I'm not entirely sure why I found myself watching G.I. Joe: The Rise of Cobra (2009, directed by Stephen Sommers) earlier this evening. Pain and drugs, I suppose. A desire for something uncomplicated maybe. I mean, I've shunned much better directors than Sommers for cinematic offenses a LOT less vexing than Van Helsing, after all. For that matter, given the state of the world even here in the (barely) first world, the resources spent on this movie seem kind of, I dunno, obscene. And still, I watched it. All. The. Way. Through.

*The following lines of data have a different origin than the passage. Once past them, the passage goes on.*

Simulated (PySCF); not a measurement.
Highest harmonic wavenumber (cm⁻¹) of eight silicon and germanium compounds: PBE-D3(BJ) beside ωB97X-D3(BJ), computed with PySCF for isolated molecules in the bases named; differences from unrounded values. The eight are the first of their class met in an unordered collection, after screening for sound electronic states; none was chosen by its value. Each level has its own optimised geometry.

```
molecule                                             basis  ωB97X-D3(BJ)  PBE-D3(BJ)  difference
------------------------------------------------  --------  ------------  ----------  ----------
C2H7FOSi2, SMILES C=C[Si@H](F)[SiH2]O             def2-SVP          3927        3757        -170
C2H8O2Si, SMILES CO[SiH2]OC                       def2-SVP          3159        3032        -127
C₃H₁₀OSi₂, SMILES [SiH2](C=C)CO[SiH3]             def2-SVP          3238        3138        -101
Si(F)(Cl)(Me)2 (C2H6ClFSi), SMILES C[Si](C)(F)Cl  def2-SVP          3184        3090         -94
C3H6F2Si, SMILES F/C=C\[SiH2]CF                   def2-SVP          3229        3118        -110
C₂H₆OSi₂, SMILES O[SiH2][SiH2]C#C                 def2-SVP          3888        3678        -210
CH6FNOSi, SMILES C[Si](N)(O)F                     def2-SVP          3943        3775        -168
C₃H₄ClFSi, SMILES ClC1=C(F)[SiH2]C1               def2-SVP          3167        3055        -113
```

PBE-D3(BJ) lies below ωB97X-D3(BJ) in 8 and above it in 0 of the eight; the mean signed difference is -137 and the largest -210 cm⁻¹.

And for a while, it wasn't half bad. I mean, it was all sound and fury--explosions and special effects without the weight and danger of real actors performing real stunts--but it wasn't as aggressively in your face as, say, a Michael Bay movie. No more so than any given Bond movie, though without Bond's wit and ruthless charm. To its credit, the movie goes to Larry Hama's (surprisingly good) comic books rather than the eighties cartoon for its inspiration. The producers even give Hama a cameo in the film. Nice of them. This follows two protagonists into the shadow world of secret wars fought with ridiculously high technology. These are Duke and Ripcord, who are tasked with transporting nano-tech warheads to their final destination for NATO. Their convoy is attacked, and the warheads are stolen. Duke comes face to face with an old flame, now reinvented as arch-villainess, The Baroness. Arriving to thwart the attack are an elite band of super soldiers called the Joes, who manage to retrieve the warheads and take them to their secret base. The minions of COBRA are the enemy in all this, under the command of shadowy arms dealer James McCullen, who fancies himself as Destro, the destroyer of nations. COBRA manages to retake the warheads and succeed in launching one at the Eifel Tower in Paris, amid much vehicular wreckage. The Joes succeed in tracing COBRA to its secret base beneath the polar ice cap and launch an assault. Mayhem ensues.
The weird thing about all of this is the almost complete absence of an ideology on either side of the equation. It's ALL about personal grudges: The Baroness has a grudge against Duke, Storm Shadow has a grudge against Snake Eyes, Destro has a grudge against, well, everyone. It's almost like watching a family spat writ large with special effects. What does COBRA stand for? What is their intent once they rule the world? Dunno. They're just evil, and we know they're evil because they're led by assholes and mutilated monstrosities. The Joes? They're the good guys by default, I guess, even if they're exactly the same kind of secret army as COBRA. They owe fealty to nation states, though.
But concerns like these fled my mind when I got to the big finale, when the Joes invade the COBRA base, because that's when it really started to insult my intelligence. For example: the Joes see a couple of missile launch tubes ahead of them as they approach underwater. Why not take them out right off? Instead, they allow the missiles to launch. Later, COBRA's high command blows the ice sheet above the base and it starts to rain down on it, in spite of the fact that ice floats. I was already grousing about the corset dilemma by this time, too, given that The Baroness is done up in high fetish fashion complete with corset and fuck-me heels, a la Kate Beckinsale in Underworld, and manages to kick ass anyway. I swear to god, screenwriters have never actually worn a corset or heels...*
At this point, too, I had already figured out why Joseph Gordon-Levitt decided to waste all that wonderful indie cred he had built up on this piece of crap. He gets to chew the scenery while remaining, essentially, unrecognizable and cash a big paycheck for a franchise movie. He has his cake and eats it.
*This is speaking as someone who collects corsets and is kind of a snob about it. Take it for what it is.
Also, I came upstairs and decided that I would do the National Book Week meme that's running around Facebook right now, the one where you grab the nearest book and post the fifth sentence on page 56? The book nearest to me was James Agee's Let Us Now Praise Famous Men, and that only emphasized how immoral a movie G.I. Joe: The Rise of COBRA is, not just because it's one of the pinnacles of American literature, not just because it's a searing socialist indictment of what Agee called "a criminal economy," but because Agee was a pretty fine film critic, to boot, and I can only imagine what he would have thought of a film as artistically bankrupt as this one is.